Saturday, November 14, 2009


Having just watched Synth Britannia, I don’t recall a ‘pop history’ with such an engaged set of participants. Although the founding synth-punks were generally unaware of each other's existence and scattered across England's industrial cities, there are a clear sets of cultural and historical inspirations for this most sustained period of experimental, popular music.

Ballard; Burgess; Burroughs; brutalism; Tangerine Dream; Moroder & Summer; Rolands; Korgs; Yamahas; and, most of all, Kraftwerk. The early synthers were electronic punks, prepared to meld that movement’s DIY ethos and agitative politics with the alienation of sci-fi and of the declining industrial cities in which they made music. The latter synthers were electronic soul boys and girls, masters of ice and fire, where the synthesizer became a one-man orchestra and the singer’s heart was worn on his or her sleeve. The bridge between these two stages was Gary Numan, whose breakthrough single with Tubeway Army reached number 1 six weeks after the 1979 general election.

Funny how you can pinpoint the transition between post-war settlement and neoliberalism almost to the day. Callaghan is in power – there is a winter of discontent – Richard Kirk and Chris Carter buy build machines from kits to make apocalyptic soundscapes – we know these experiments (social democracy, Vorticist pop) are doomed to fail, but it’s hard not to see them as Utopian. Late 70s Britain and late 80s East Germany – both are inherently lacking, compromised by what they have sown, corrupted from the start. And yet, both hold a promise, a promise of something that could Really Exist.

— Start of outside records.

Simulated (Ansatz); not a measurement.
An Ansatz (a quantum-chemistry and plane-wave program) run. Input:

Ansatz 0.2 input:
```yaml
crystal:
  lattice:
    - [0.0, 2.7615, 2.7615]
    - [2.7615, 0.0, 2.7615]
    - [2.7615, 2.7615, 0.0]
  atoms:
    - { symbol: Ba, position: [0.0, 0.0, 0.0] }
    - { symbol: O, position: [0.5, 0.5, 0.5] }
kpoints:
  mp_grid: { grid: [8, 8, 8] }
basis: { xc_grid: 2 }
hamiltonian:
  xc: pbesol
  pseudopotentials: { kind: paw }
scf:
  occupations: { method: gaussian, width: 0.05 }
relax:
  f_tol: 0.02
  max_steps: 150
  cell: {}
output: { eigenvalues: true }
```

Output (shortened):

Fast-forward to 3 May 1979, and the promise is broken. Fast-forward to 30 June 1979 – the boy who makes no bones about wanting to be a pop star is at number 1 with “Are friends electric” and the Human League threaten to call it a day. Politically, economically and culturally, these dates signify the end of what should have been and the beginning of what is.


Throbbing Gristle and John Foxx could not to let the passing of an era dissuade them from making incessant, spectral records which haunt the new world order (in 79/80, and still today). Foxx’s Metamatic is music for a lost London, a city where docks and manufacturing industry had vanished, where underpasses, plazas and burned-out cars scarred the glassy, greasy, greedy landscape. It also recalls a childhood spent in post-war Lancashire:

I used to travel by bus a lot when I was a kid, and I used to look out of these windows and see these gaps in the buildings, and overgrown places where we used to play, that had been bomb sites. The war seemed a long time before that, it seemed like ancient history to us, but of course it was only five years, really, or maybe a little bit longer, but not much — ten years at most.

And then the other layers of ruins, where I grew up in the north-west, when factories were closing down, and we used to play in the factory buildings, enormous buildings, and they became overgrown, and I used to walk into the offices and see all the paperwork. I remember seeing paperwork with brambles growing out of it, because they’d decayed so much that it was able to support another form of life. I remember thinking how, all the accounts were written by hand, and I remember thinking how interesting it was that someone would spend their life on this stuff, and now it is just fodder for a blackberry bush growing out of it.

Like Ballard’s Concrete Island, Metamatic eulogises “the unintended, forgotten, abjected corners of town planning,” the bombed-out tabulae rasae for the Modern Movement. The album was recorded in the East End, just down the road from 10 Martello Street, where Throbbing Gristle recorded 20 Jazz Funk Greats in a subterranean studio level with the plague pits, with the lost things and forgotten dead on which the city is built.


“It was grim,” agree Cosi Fanni Tutti and Chris Carter, living among “the endless dead who, if they returned from their graves beneath the London soil, would far outnumber the living.” TG turn away from the dawn of a new era, recoiling from the post-industrial glare back to a primordial and desolate darkness. Trusting in the environment in which they live and work, they build synthesizers to remake the world, uncovering layers which have been paved over in the pursuit of progress. Under the paving stones ... the boneyard.

The world is made afresh with every generation, and evil prevails. But just as evil may justify the existence of God (for without God, where lies the root of all evil?), it also justifies Utopia. We must blame our ills on failed Utopias, so that we can seek new Utopias that can redeem us. The end of history cannot be. We need new creations to deliver the justice denied by the present.